Taking over as the president of Ficci, Harshavardhan Neotia, chairman of Ambuja Neotia Group called for more reforms including making tax administration friendly and adversarial. In an interview to Aanchal Magazine and Sandeep Singh, Neotia said that reforms undertaken by the government over the last 18 months will start to yield results now. Excerpts:
How do you see things now after almost 18 months of the Modi government?

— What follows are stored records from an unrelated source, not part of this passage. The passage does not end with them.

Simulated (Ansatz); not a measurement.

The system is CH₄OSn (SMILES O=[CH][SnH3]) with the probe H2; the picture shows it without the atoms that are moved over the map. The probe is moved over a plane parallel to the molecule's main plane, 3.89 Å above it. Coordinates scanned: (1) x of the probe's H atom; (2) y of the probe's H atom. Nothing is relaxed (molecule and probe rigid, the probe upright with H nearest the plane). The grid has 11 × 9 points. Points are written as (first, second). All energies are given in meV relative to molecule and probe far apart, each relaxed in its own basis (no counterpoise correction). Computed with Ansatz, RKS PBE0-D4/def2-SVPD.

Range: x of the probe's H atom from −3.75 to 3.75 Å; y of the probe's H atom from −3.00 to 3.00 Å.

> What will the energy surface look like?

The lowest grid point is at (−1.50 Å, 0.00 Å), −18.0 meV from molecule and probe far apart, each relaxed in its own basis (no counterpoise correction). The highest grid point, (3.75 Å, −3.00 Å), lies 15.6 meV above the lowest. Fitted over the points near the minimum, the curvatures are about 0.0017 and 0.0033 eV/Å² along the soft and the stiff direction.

I sense that we are on the cusp of a positive upward movement. In the given global context, while 7.2 per cent or thereabouts is not a bad number, there were expectations of a higher figure. My sense is that we would be moving in that direction from now on and the building blocks of some of the reforms that Modi government has introduced over the last 18 months will start yielding some results.One of the major stimulus that the government had put in was a large dose of public expenditure and it takes time for the whole process to unfold in the form of actual money going into the ground. There are some indications of improvement like the beginning of a positive trend in demand for bitumin and cement as well. I understand that while road construction stood at 7-8 kilometres a day about three years ago, it has gone up to around 15 kilometres and is likely to reach 30 kilometres in the next two years.
What are the issues that you think still need to be addressed?
We need to make tax administration more friendly, less adversarial. We will work with the government on ease of doing business. We would like to see widening the tax net as we feel that 2.8 to 2.9 per cent of people paying taxes is a very small number and this should be around 5 per cent. Widening tax base is important to have a moderate tax regime. We will press for disinvestment and also like to see recapitalisation of banks, particularly those that have a large overhang of NPAs. It is important because once the growth cycle comes back, the banks should be in a position to lend.
Do you see GST impasse stalling growth?
It has not been there and so GST cannot be stalling growth. Yes, it is an important legislation, will be a radical move towards unifying our markets and will bring lot of non-compliant people within the tax net and broaden tax base. Studies suggest that it will be helpful in propelling our GDP by 1-1.5 per cent by bringing in calculation, things that were out of it. I have no reason to feel that it won’t come and I think that should have come by now. However, as the FM said that it is better to have a delayed GST than to have a poor GST, I agree with the same.
Are benefits of rate cut coming and what is your expectation on more cuts?
Interest rates haven’t come down as far as consumers are concerned. RBI has cut the rates but since the savings rate continue to be high, banks have not passed the full benefits. We feel that at least 1.5-2 per cent moderation is needed from a year ago. While some of it has come, another 1 per cent or more needs to come through and it will bring both the EMIs for consumers and interest rate for business groups down. It will increase the risk taking ability of the investors.
While higher public expenditure was expected to crowd in private investment, when do you see that happening?
Private investment will crowd in, there is no doubt about it. There is a lag because it’s not as though all public investment actually has gone on to the ground as there is a process of clearance and so it takes time.
Also, most of the firms had built capacities in expectation of 8 per cent growth but that has not happened over the last 3-4 years and hence everyone was saddled with excess capacity. Also, as the economy was sluggish there are underutilised assets and subdued prices. There has been a pick-up in growth in the last 18-24 months to some extent and going forward we may possibly reach optimal capacity utilisation. So the investment cycle can now come in but some sectors like steel may continue to be on a low for some time.